Another post for me that is simple and hopefully serves as an example for people trying to get blogging as #SQLNewBloggers.
I saw the addition of FORMAT() to the T-SQL language, but didn’t play with it much. Recently it appeared in some code, and decided to experiment a bit. I had assumed this was mainly for dates, but it’s a general format/culture function that handles numbers as well.
On the doc’s page, there are the basic description of the parameters, which are NVARCHAR(), so passing in VARCHAR() causes an implicit conversion. It shouldn’t be much, but there are already performance penalties (see Aaron Bertrand’s piece), so don’t add to the overhead.
One good thing to note is that if you pass in invalid formats or cultures, a NULL is returned. Since the format and culture strings aren’t completely intuitive, this might be a source of issues in your code.

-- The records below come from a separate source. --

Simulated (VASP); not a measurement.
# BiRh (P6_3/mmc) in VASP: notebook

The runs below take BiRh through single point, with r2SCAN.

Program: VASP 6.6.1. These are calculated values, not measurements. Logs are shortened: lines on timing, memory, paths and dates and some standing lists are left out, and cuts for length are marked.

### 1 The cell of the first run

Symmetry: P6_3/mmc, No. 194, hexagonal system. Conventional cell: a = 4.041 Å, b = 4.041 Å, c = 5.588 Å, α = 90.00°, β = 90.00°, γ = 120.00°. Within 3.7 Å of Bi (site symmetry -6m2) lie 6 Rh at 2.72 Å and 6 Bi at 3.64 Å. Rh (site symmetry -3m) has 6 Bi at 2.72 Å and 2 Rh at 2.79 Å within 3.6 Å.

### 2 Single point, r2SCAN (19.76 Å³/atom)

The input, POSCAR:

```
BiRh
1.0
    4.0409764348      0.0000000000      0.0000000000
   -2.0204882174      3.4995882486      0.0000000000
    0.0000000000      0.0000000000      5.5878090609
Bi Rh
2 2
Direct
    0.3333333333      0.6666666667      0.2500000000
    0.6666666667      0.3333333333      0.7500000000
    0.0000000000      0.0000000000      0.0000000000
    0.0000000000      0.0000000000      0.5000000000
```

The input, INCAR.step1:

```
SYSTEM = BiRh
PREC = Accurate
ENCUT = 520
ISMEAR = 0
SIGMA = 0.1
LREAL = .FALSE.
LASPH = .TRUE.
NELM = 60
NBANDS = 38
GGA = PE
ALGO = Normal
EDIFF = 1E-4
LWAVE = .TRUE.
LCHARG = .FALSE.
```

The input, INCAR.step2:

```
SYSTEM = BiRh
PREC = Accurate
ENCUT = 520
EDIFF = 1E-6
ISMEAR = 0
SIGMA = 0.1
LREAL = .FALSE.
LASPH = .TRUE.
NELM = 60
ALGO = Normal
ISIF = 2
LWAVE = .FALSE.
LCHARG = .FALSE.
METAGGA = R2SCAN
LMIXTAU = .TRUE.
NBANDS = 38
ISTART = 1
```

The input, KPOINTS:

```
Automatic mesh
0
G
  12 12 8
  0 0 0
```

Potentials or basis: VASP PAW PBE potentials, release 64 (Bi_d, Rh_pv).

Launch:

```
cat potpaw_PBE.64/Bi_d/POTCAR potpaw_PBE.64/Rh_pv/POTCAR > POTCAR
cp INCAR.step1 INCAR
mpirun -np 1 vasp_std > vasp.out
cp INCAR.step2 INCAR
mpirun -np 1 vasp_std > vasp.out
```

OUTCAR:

This is a neat function, relying on CLR formatting rules. That means I can do fun things like:
DECLARE @i int = 5000; SELECT FORMAT(@i, N'USD$#');
DECLARE @i INT = 5000 ; SELECT FORMAT(@i, N'# dahlahs') ; GO
Which gives me:
There are lots of formats, and certainly lots of nuances to numeric formatting strings. It’s worth reading up if you plan to use this, but again, beware of performance. I’d avoid using this if the data size is large, maybe more than a few hundred rows.
After all, the database server is a shared resource, and using this CPU to handle simple formatting may not be the best use of your system.